Equipped with a wide range of traditional and state-of-the-art super-computing systems, the GRC’s centrepiece is a newly installed data visualisation suite for stereoscopic projection and for the 3D VR exploration of geoenvironmental problems.
The Centre is also equipped with extensive geotechnical and geoenvironmental experimental laboratory facilities. This includes a 100G large 3m-diameter geotechnical centrifuge for the simulation and modelling of geotechnical structures and processes.
The Geoenvironmental Research Park, or GRP, is a £5M consortium project led by the Centre. The GRP performs large scale R&D, in situ field testing and demonstration projects for Objective 1 environmental SMEs. Its base site is in Port Talbot and it has further satellite sites across Wales.
The Centre is the lead partner in a pan-European infrastructure co-operation network, benefiting from access to a wide variety of European-based facilities and expertise via the GeoEnvNet project. The class of infrastructure covered by the network includes large-scale testing facilities, large-scale computing facilities and centres of competence.

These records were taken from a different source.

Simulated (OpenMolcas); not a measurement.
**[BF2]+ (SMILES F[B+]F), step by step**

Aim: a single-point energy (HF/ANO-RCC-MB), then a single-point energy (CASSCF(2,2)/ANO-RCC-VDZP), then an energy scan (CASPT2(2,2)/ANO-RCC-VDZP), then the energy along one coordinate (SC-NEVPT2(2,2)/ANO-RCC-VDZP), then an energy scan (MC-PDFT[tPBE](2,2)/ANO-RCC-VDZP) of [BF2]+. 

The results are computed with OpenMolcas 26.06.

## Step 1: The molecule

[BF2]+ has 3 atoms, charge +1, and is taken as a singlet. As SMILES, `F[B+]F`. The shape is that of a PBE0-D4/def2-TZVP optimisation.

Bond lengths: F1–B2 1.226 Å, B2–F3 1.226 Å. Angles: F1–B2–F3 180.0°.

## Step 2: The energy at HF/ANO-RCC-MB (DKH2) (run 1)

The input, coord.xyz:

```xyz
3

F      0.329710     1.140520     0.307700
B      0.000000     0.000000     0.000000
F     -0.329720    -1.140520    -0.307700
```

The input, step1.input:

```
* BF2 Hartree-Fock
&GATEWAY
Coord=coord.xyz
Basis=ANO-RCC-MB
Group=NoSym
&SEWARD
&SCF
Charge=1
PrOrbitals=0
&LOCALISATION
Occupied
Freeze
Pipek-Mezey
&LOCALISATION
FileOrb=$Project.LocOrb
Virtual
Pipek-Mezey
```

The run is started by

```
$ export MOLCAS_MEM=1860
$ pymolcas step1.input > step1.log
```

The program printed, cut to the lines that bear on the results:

As the founding member of the highly successful all-Wales Land Regeneration Network (LRN), the GRC held workshops, seminars and networking sessions for the delivery and dissemination of valuable industry information. The LRN co-hosted and supported numerous launches and public consultations for environmental stakeholders in Wales.
In addition to high specification PCs the Centre uses the newly procured cluster managed by Advanced Research Computing @ Cardiff (ARCCA), boasting 2048 3.0GHz processing cores and a high-performance interconnect. Facilities also include a distributed computing system that utilises the large quantity of spare CPU time available on desktop PCs around the university.
Experimental equipment includes leaching columns and triaxial permeameters; computer-controlled triaxial testing equipment; graviometric and volumetric pressure plate extractor equipment; and a large scale shear box.
Analytical facilities are also available for solids, liquids and gases, such as X-ray diffraction, X-ray fluorescence, electron microscopy, gas chromatography, ion chromatography, and atomic absorption spectrometry.